3. Effluvia and orifices
Or, as Nordmann also puts it, “stuff that comes out of your body and where it comes out of”. These words still cause offence because they repulse us and refer to things that can endanger our health. There is a gender divide, though: Nordmann says that menstrual blood is rated by men as the third most disgusting thing after faeces and vomit. However, women rank it eighth, after semen.
4. Sexuality
Most notably “fuck” in its various forms, but also words such as “bugger” and “wanker”. Nordmann explains that, while sex should be pleasurable, it is also risky: “Sex can result in STDs, it can result in unwanted babies, and the sex itself can be unwanted and violent.
“Sex can be so desperately wanted but not present…and sex can be between people who should not have sex, in the case of incest or paedophilia.
“If we think about sex in those terms, it becomes clear why we would have a set of words [generating] extreme emotional negative emotions.”
And there is gender bias in sexual swearing, as seen in the lack of a male equivalent for “slut” – a word thrown at women “for daring to have a sex drive and acting on it”.
5. Slurs
The most offensive category of swearing – “even though they’re not classic swear words, they provoke such strong negative reactions” because they are used to insult myriad groups of people.
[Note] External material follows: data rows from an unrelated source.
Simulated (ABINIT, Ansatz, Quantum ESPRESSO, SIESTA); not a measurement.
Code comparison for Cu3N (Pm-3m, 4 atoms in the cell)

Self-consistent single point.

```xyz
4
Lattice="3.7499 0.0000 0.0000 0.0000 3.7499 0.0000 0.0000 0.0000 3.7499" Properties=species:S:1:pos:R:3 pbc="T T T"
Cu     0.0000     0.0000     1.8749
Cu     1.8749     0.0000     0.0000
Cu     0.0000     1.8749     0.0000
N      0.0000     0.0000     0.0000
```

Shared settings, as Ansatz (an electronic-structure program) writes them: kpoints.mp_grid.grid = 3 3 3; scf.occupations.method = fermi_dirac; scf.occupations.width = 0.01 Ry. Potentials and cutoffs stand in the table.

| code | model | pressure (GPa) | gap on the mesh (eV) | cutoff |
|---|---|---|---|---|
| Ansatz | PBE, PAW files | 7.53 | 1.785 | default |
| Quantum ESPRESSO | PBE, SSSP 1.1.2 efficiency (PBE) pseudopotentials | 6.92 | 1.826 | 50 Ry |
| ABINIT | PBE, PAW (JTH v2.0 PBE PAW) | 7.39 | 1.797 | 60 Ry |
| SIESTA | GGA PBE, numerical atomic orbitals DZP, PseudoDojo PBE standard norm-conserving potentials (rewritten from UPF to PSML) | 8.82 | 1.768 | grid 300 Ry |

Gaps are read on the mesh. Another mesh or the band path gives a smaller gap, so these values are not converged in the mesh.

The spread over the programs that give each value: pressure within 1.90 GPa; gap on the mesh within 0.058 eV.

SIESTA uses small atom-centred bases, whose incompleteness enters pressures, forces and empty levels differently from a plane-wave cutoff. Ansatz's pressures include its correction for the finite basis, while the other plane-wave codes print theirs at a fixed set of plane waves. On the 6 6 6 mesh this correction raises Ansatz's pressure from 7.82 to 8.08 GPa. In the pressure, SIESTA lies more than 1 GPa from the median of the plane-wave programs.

Nordmann has had a “huge amount of anxiety” about saying any of these words out loud during her presentations but, generally, she does put them on slides because she wants people “to feel the deep discomfort that you should feel when you read these words”.
“These are not words, these are entire viewpoints that are encapsulated in a couple of syllables,” says Nordmann, who draws on personal experience. “I have had the word ‘dyke’ thrown at me more times than I can count – normally from groups of men and moving cars.
“And let me tell you, when that word has been thrown at me, they are not simply pointing out that I am gay. They are not playing ‘I Spy’ – I have checked. When the word ‘dyke’ is thrown, it doesn’t mean ‘lesbian’ – it means ‘incorrect woman’, it means ‘unattractive’, ‘manly’, ‘sinful’, ‘freak’, ‘queer’, ‘disgusting’.”